* New: In Cumulus/plugins.block.matrix.RegisterMatrix, based on pattern
matching the output of DFF, allow to rebuild and place a matrix of
DFF constituting a RAM.
It finally proven not useful because it is a too naive approach.
Intermediate gates (buf_x2) must be found too. Most of the control
signals have more than 20 sinks so gets splitted by HFNS and lastly,
we would want the decoder to be integrated too, but they are not
regulars.
The right way to do it is to create a generator that build it
then expose it in a way nMigen can understand (not the other way
around, nMigen -> Yosys).
* New: CRL::SubNetNames (in ToolBox), takes a VHDL signal name, vectorized
or not and allow to generated sub-net names from it, with respect to
the original vector name.
Examples:
* machin -> machin_hfns_0, machin_hfns_1, ...
* bidule(3) -> bidule_bit3_hfns_0, bidule_bit3_hfns_1, ...
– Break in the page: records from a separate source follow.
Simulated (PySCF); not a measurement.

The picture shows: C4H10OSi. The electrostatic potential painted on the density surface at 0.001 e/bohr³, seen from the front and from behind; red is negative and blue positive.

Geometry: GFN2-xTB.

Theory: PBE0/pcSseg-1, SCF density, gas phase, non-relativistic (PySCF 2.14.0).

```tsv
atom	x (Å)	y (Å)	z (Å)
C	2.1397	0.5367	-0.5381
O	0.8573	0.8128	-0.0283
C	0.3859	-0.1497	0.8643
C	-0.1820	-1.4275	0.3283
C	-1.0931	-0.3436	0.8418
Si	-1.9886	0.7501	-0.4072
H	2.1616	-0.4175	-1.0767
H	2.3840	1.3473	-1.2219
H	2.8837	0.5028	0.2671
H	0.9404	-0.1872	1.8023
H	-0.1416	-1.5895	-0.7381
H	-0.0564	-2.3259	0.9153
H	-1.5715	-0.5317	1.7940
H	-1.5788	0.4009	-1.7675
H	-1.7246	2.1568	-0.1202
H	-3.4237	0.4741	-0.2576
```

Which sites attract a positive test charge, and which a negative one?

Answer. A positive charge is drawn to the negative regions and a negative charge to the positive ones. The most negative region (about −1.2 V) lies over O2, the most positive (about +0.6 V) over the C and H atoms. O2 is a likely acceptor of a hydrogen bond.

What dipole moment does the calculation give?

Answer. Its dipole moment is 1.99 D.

Makes use of the POSIX regex library to avoid Boost dependencies.
* Bug: In HyperNet_ComponentOccurrences::Locator::progress(), (Collection
locator), the _netOccurrenceLocator (which progess along the various
Net occurrences of the HyperNet) was not in synch with the
_componentOccurrence locator of the current net. It was pointing
to the *next* net occurrence.
The result was the generation of a path for the net commponents
that was incorrect (it was the path of the *next* net occurrence),
and making Occurrence constructor throw an exception.
* Change: In Cell::flattenNets(), DeepNet::_createRoutingPads(),
Occurrence::Occurrence() and UpdateSession, added even more trace
informations.
* Bug: In RoutingPad::setExternalComponent(), we where always forcing
the materialization of the RoutingPad (QuadTree insertion). Now
respect the Go::enableAutoMaterialization() state.
Forcing the materialization is equivalent to having an
UpdateSession. So when creating large amount of RoutingPads it did
result in huge slow down, like in HFNS algorithms.
With this modification we go down from 6h+ to 4m for the ls180.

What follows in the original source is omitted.